Gang Slaying Draws 2nd Life Term
Saturday, December 17, 2005
A member of the violent street gang Mara Salvatrucha was sentenced yesterday in Alexandria federal court to life in prison for his role in the fatal shooting of a rival gang member almost two years ago, officials said.
U.S. District Judge T.S. Ellis III ordered Alirio Reyes, 27, of Herndon to spend the rest of his life in prison for the May 2004 slaying of Jose Sandoval, 17.
Reyes agreed to plead guilty to the federal charges on the third day of his trial in September. By accepting the terms of the plea, Reyes became the second person convicted in a regionwide effort to target the mostly Latino gang using broad federal racketeering laws.
His accomplice, Osmin Heriberto Alfaro-Fuentes, 27, pleaded guilty in September and was the first Mara Salvatrucha, or MS-13, member convicted in the Washington region on racketeering charges. He was sentenced to a mandatory life term last week.
"With these sentencings, two extremely dangerous gang members will be off the street permanently," U.S. Attorney Paul J. McNulty said in a statement. "This victim was senselessly gunned down in the prime of his life. This case demonstrates the destructiveness of gang membership."
Sandoval's slaying also heightened awareness of the Washington area's growing problem with gangs such as MS-13. It came less than a week after a gang-related machete attack on a 16-year-old in the Alexandria section of Fairfax County.
Together, the episodes galvanized interest from politicians and led to more law enforcement task forces and increased anti-gang education efforts in the region.
Reyes and Alfaro-Fuentes were indicted last December on racketeering and other counts for their roles in the slaying of Sandoval, who also lived in Herndon. The case spotlighted the increasing use of racketeering charges, which have long been used to combat more traditional organized crime, against violent street gangs.
Federal prosecutors in Maryland recently charged 19 MS-13 members with racketeering counts, the first such cases brought there, after a surge of gang violence.
Prosecutors said Alfaro-Fuentes and Reyes confronted Sandoval and a 16-year-old girl as they walked in the area of Cavalier Drive and Park Avenue in Herndon to determine whether they were rival gang members.

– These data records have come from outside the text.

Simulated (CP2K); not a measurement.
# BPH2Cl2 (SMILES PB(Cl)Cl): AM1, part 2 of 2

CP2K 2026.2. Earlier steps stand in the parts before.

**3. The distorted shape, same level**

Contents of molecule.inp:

In his plea three months ago, Reyes said he shot both teenagers because Sandoval said he was a member of the rival 18th Street gang and because the rules of MS-13 required him to attack rival gang members, prosecutors said. The companion was wounded.
Alan Yamamoto, an attorney for Reyes, did not return a message left for him.
In an interview in September, he said his client felt compelled to shoot Sandoval but didn't mean to hit the girl. "It was absolutely senseless," he said.